To grow healthy, productive tomato plants isn't really as hard as you might think. It's easy and fun to grow your own tomatoes, and the bonus is, you'll enjoy fresh, delicious tomatoes all summer long, right from your own backyard.
- The Soil. First, you need good soil to grow tomato plants. If you don't know your own soil's makeup, you can have it analyzed for free at your local cooperative extension. Then, you can add the right blend of fertilizers and additives, like lime, or clay, to help grow the perfect tomatoes. Another solution is to buy potting soil and add it to your garden or container, and grow your tomatoes in this mineral-rich soil. If you have a compost pile, add compost to your garden soil and you should be ready to plant your tomatoes.

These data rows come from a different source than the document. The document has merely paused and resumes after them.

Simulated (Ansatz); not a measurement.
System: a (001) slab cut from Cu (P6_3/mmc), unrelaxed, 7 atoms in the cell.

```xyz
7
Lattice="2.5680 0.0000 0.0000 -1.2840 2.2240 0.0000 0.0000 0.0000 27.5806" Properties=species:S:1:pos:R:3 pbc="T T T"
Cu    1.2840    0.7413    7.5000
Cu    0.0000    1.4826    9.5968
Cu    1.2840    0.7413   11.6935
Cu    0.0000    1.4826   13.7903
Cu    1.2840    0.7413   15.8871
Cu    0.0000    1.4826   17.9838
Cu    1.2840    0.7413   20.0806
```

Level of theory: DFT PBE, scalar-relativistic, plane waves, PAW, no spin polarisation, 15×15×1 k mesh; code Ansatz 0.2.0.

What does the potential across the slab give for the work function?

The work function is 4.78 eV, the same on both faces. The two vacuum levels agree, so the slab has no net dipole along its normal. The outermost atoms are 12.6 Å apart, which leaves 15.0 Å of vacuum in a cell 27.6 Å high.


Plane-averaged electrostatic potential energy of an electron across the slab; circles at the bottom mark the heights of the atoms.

- The Plants. Most local garden centers carry a wide variety of tomato plants you can grow at home. If you live in a colder climate, where your summer growing season is relatively short, look for early producing varieties, like Early Girl, Better Boy, Red Rocket, or Sugar Baby. Other varieties you may see at your local garden store may be Brandywine, Beefsteak, Celebrity, or many heirloom varieties. When you grow tomatoes, be sure to plant several different varieties that mature at different times, so you'll have tomatoes throughout the growing season. You should expect to pay around $4.00 for plants, although heirlooms may be a little bit more.
- Planting the Tomatoes. Be sure to dig a deep hole and bury your tomatoes deep into the ground. You can bury the first set of leaves; this will help form a strong and healthy root system. Be sure to give your transplanted plant a good drink as soon as you plant it, this will help keep it from going into transplant shock. You should use about a gallon of water per plant.
- Space the Plants. Growing tomatoes is easy, but don't forget that small plants grow into mature plants, and they need space to grow. If you're going to grow your tomatoes spread out on the ground, plant your plants at least 3 feet from each other to give them plenty of room to spread. If you're going to grow tomatoes with tomato cages, you only need to plant them about 18-inches apart, but don't forget you need to have room between the plants so you can work around them.
- Watering. Water with about two cups of water for two weeks after you plant, and then water two to three times a week with about a total of 2 gallons of water, but you need to water more if it's really hot or dry in your area.